Stan_plm? estimate linear model with time and individual fixed effects

I am currently trying to migrate an existing plm model to Stan, whereby the existing model looks like this:

plm(views_trend ~ first_period + second_period + third_period,
effects = "twoways",index=c("channel_id", "week"), model="within",
data = panel)


So there are 3 dummies encoding different time periods (first_period, second_period & third_period) and fixed effects (channel_id & week). I was not able to find a stan_plm method so I selected stan_lm:

reg.stan2 <- stan_lm(views_trend ~ first_period + second_period + third_period +
week + channel_id, data=ps, prior = R2(0.75), iter = 2000, chains = 3, cores = 3,
seed = 232L)


It seems like the fixed effect-dummies need to much memory (I have about 50 weeks and 5000 channels), that’s why I am not able to run it (Error: cannot allocate vector of size 3.3 Gb). Now I would have some questions:

• Are there already prepared models for estimating fixed-effect models like stan_plm, stan_fem or something similar?
• Are there alternatives to dummy-encoding or do I have to do a manual demeaning beforehand?
• Are the two models equivalent?
1 Like

We don’t yet have stan_plm or anything like it in rstanarm, but adding the dummy variables is equivalent to what plm does by default. You can do the demeaning but that results in a posterior distribution that understates you uncertainty due to all those estimated means.

My guess is that it is the QR decomposition that is exhausting the memory rather than the dummy variables themselves. I guess we could do the QR decomposition sparse. If you can estimate it with the biglm function in the biglm R package, there is a stan_biglm function you can use.

1. Does QR decomposition drain memory - and so shouldn’t be used on a large data-set? Interesting.

2. How to control for agent (individual-specific) fixed effects then, when one has too many agents? For example, I have a panel of 10,000 firms say over time (T =20). I will run a hierarchical model across 5 time periods (binned time intervals). But also want to control for time-constant, firm-specific, fixed effects. How to do this optimally? Having one dummy for each firm does not make sense.

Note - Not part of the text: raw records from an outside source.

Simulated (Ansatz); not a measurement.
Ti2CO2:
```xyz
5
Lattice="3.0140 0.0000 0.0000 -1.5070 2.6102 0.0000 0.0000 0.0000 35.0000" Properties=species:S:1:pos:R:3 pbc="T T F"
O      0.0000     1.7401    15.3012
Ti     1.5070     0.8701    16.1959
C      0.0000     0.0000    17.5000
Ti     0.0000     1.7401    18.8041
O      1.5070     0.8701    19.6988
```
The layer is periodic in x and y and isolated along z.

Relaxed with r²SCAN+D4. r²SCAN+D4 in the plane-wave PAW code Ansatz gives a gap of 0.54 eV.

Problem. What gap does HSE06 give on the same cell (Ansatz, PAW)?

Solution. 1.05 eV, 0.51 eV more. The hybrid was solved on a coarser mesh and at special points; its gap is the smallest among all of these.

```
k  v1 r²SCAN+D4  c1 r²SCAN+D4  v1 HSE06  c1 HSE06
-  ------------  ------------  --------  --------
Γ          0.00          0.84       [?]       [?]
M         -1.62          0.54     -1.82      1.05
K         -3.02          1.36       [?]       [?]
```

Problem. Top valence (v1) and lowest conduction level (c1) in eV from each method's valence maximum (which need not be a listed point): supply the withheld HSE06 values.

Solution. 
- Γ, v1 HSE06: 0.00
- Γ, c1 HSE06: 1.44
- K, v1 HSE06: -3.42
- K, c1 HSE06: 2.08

If you would prefer me to start a new post on this I can. But the topic seems quite similar. Any help would be much appreciated.

Many thanks,

Ilan Strauss

Doing a QR decomposition in the Stan language (as opposed to beforehand in R) is memory-intensive because it produces an orthogonal factor that is N \times N rather than N \times K. But we added a qr_thin_Q function a couple versions ago that avoids this problem and basically does what R does, although R can compute it using multiple threads.

I haven’t thought that much about your second question, but I think you would want to do 10,000 thin QR decompositions and then restrict the coefficients on the \mathbf{Q} matrices to be the same or else not too different across firms.

1 Like

Hey!

Maybe you can try reformulating you model matrix into a “dense” part (your predictor variables) on which you can use QR and a sparse part (the fixed effects) on which you can use csr_matrix_times_vector. It’s not perfect, but worked for me in a (presumably) similar situation.